09/05/2019 John Grubbs
Helicopter parent

For too many millennials, parents have micromanaged every part of their lives.  Having Mom or Dad hover over them, then rush in and “save the day” every time a child encounter stress is normal in today’s culture.  “Helicopter parenting,” can range from scheduling a play date for a four-year old to writing college admissions essays in the hopes the child gets into the best college.  Helicopter parent is a term for a person who pays extremely close attention to his or her child or children, particularly at educational institutions. They rush to prevent any harm or failure from befalling them or letting them learn from their own mistakes, sometimes even contrary to the children's wishes. They are so named because, like a helicopter, they hover closely overhead, rarely out of reach whether their children need them or not.

In Dr. Haim Ginott's 1969 book Parents & Teenagers by teens who said their parents would hover over them like a helicopter.  It is also known as "lawnmower parents," "cosseting parent," or "bulldoze parent."

Some helicopter parents continue to hover over their children into adulthood.   According to an Adecco survey cited by the Wall Street Journal, eight (8) percent of recent college graduates chose to bring their parents to a job interview.  Even more amazing is the fact that a full three (3) percent actually had their parents attend an actual job tryout.

Hyper-parental involvement is not a very positive trend.  Research reveals that too much parental involvement in children’s lives can actually result in lower grades and decreased motivation for their kids. The Wall Street Journal says employers are catering to the odd tendency by hosting “Take Your Parents to Work” days and even inviting them to corporate open houses.  We must examine what has changed to make this generation so different by looking at it from their perspective.

Helicopter parents are protecting children from bad outcomes such as being unhappy or failure.  However these negative outcomes are some of life’s best teachers.  Over parenting is a learned behavior among peers.  We watch other parents do it and our need to protect becomes hypersensitive.

Helicopter parenting can result in five negative outcomes says Dr. Gilboa:

  • Low confidence and poor self-esteem. Since my parents don’t trust me, I must not be capable.
  • Poor coping skills. I have never learned how deal with loss or disappointment in life.
  • Unhealthy anxiety. I feel anxious and depressed.
  • Sense of entitlement. I have always been a winner.  I am wonderful.  I must get my way.
  • Poor life skills. My mom wakes me up for classes in college.  My dad pays my bills.

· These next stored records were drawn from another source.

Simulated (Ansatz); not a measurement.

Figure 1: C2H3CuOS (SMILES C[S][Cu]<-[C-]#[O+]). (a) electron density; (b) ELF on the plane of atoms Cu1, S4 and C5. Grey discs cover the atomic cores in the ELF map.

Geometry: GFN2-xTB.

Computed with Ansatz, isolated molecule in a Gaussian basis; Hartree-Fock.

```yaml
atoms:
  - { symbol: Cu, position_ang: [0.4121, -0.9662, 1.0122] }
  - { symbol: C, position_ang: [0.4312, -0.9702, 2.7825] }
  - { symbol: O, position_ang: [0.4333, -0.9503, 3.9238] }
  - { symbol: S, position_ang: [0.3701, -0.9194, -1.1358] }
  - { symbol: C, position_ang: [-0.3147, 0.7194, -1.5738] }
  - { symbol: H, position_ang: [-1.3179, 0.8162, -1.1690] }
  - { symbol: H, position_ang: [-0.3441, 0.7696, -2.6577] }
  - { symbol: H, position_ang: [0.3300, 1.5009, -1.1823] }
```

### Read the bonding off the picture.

Today’s workforce is different and if we try to manage them like generations of the past, we will struggle.  Supervisors must be more sensitive to each individual and understand employees may lack basic life skills as young adults.  Parents must resist the urge to solve and support by letting children fail in a safe yet constructive environment.  I refer to this as controlled failure and it can apply to grades, jobs, and relationships.